The BC Liberals are pledging the province's first social assistance rate hike in 10 years during the speech from the throne this week.

Christy Clark's government said it will be promising a $100 monthly increase to the welfare rate in Thursday's throne speech, as well as a ban on political donations from corporations and unions.

Both policies were part of the NDP's election platform, and have been embraced by the Liberals as their minority government faces likely defeat at the hands of NDP and Green MLAs, who outnumber them by one seat in the legislature.

Some advocates who have been urging the province to provide more social assistance funding for years described the Liberals' sudden about-face as "quite suspect."

"I do respect that maybe they've come around but I just think we could have come around a lot sooner. People are living in the most abject, desperate poverty in the richest province in Canada," said Faith Bodnar of Inclusion B.C., a group that represents people with disabilities.

"They don’t have proper places to live, some of them are homeless, they can't have enough food."

A 2015 petition to increase assistance rates that was signed by more than 20,000 went completely ignored by Clark's government, she added.

"We weren't able to even get the government to come out and receive the petition. We made sure they got it in the legislature, and they didn't even respond to it and say they got it," Bodnar said.

The social assistance hike would bring the rate up to $710 a month in B.C. The Liberals said they also intend to implement a new process for determining annual increases, and to index disability rates with the Consumer Price Index going forward.

But poverty advocates from the Raise the Rates coalition said after a decade without an increase, the expected hike simply doesn't cut it.

"We know this has nothing to do with actually making this province livable – it is way too little, much too late," organizer Kell Gerlings said in a statement.

Gerlings, who suggested the Liberals' promises are "shenanigans," said a monthly rate of $1,500 is what's needed to actually help struggling people back on their feet.

During the campaign, both the Liberals and NDP were criticized for accepting massive political donations, but only the NDP promised to rid the province of them. As opposition, the party proposed such bans half a dozen times in the legislature, only to see each of them defeated.

Supporting the ban now seems like little more than a last-ditch effort by the Liberals to cling to power, said NDP MLA Carole James.

"When they're in their last days, to be able to say that they care about it, it's simply a desperation move on behalf of the premier," James said.

But Andrew Wilkinson, who was recently named Attorney General for the Liberals, said the party is only trying to respond to the will of voters, who put them in their current precarious position.
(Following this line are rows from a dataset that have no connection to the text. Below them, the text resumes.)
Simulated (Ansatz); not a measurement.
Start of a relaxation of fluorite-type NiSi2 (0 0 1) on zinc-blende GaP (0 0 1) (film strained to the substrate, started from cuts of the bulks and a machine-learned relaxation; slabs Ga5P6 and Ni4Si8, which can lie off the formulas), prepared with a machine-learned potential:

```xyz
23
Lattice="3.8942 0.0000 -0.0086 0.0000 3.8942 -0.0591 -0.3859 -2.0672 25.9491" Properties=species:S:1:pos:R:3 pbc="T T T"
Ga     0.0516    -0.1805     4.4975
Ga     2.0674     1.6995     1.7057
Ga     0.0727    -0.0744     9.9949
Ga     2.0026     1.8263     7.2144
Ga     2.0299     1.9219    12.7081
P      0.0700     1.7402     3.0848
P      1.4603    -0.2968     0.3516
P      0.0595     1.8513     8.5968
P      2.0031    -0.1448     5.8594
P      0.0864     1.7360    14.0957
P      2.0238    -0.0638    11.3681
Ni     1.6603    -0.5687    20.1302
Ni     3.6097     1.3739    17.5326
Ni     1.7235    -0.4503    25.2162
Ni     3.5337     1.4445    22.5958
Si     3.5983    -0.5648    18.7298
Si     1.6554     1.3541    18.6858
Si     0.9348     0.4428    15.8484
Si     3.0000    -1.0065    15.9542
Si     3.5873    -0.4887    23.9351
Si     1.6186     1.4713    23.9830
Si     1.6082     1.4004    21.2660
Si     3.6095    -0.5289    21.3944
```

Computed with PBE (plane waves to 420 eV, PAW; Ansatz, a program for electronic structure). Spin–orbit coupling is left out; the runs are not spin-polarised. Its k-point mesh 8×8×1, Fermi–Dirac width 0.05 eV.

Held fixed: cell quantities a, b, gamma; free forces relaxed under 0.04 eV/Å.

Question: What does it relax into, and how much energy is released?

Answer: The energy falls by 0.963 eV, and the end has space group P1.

"Governments and political parties need to be continuously learning and continuously listening, and we've done that," Wilkinson said Monday.

"We've learned the lessons of the election campaign, and one of them was to get union and corporate money out."

Apart from the ban, the Liberals also said they intend to impose limits on individual donations, but the party hasn't said what those limits might look like.

Currently, donors to B.C. political parties, including people who live in other provinces and countries, can legally give any amount they please.